Neither the Trustee nor the unitholders can influence or control the operation or future development of the underlying properties. The Royalty
Properties are owned by independent working interest owners. The working interest owners manage the underlying properties and handle receipt and payment of funds relating to the Royalty Properties and
payments to the Trust for the Royalty. The failure of an operator to conduct its operations, discharge its obligations, deal with regulatory agencies or comply with laws, rules and regulations,
including environmental laws and regulations, in a proper manner could have an adverse effect on the net proceeds payable to the Trust.
The
current working interest owners are under no obligation to continue operating the properties. Neither the Trustee nor the unitholders have the right to replace an operator.
The Trustee relies upon the working interests owners for information regarding the Royalty Properties.

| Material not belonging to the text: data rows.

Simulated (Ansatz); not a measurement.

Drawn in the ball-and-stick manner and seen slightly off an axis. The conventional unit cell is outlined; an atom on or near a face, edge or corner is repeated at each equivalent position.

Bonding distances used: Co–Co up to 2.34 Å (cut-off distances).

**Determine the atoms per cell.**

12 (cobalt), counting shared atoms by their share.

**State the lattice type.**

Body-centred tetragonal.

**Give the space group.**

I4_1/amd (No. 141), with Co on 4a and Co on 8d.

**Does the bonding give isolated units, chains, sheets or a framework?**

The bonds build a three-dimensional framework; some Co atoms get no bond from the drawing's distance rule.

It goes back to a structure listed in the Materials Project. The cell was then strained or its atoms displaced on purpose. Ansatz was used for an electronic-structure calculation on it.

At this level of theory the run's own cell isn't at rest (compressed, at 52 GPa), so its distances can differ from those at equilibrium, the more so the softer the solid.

The Trustee relies on the working interest owners for information regarding the Royalty Properties. The working interest owners control
(i) historical operating data, including production volumes, marketing of products, operating and capital expenditures, environmental and other liabilities, effects of regulatory changes and
the number of producing wells and acreage, (ii) plans for future operating and capital expenditures, (iii) geological data relating to reserves, as well as related projections regarding
production, operating expenses and capital expenses used in connection with the preparation of the reserve report, (iv) forward-looking information relating to production and drilling plans and
(v) information regarding the Royalty Properties responsive to litigation claims. While the Trustee requests material information for use in periodic reports as part of its disclosure controls
and procedures, the Trustee does not control this information and relies entirely on the working interest owners to provide accurate and timely information when requested for use in the Trust's
periodic reports. Information regarding operations has been subject to errors and adjustments in the past. Accordingly, the Trustee cannot assure unitholders that other errors or adjustments by
working interest owners, whether historical or future, will not affect Royalty income and distributions by the Trust.
Under
the terms of the Trust Indenture, the Trustee is entitled to rely, and in fact relies, on certain experts in good faith. This reliance includes the use of an independent petroleum
engineering consultant to prepare estimates of net proved reserves attributable to the Trust. This independent petroleum engineering consultant in turn relies on information provided to it by the
working interest owners. While the Trustee has no reason to believe its reliance on experts is unreasonable, this reliance on experts and limited access to information may be viewed as a weakness as
compared to the management and oversight of entity forms other than trusts.
The owner of any Royalty Property may abandon any property, terminating the related Royalty.
The working interest owners may at any time transfer all or part of the Royalty Property to another unrelated third party. Unitholders are not
entitled to vote on any transfer, and the Trust will not receive any proceeds of any such transfer. Following any transfer, the Royalty Properties will continue to be subject to the Royalty, but the
net proceeds from the transferred property would be calculated separately and paid by the transferee. The transferee would be responsible for all of the obligations relating to calculating, reporting
and paying to the Trust the Royalty on the transferred portion of the Royalty Properties, and the current owner of the Royalty Properties would have no continuing obligation to the Trust for those
properties.
The
current working interest owners or any transferee may abandon any well or property if it reasonably believes that the well or property can no longer produce in commercially economic
quantities. This could result in termination of the Royalty relating to the abandoned well.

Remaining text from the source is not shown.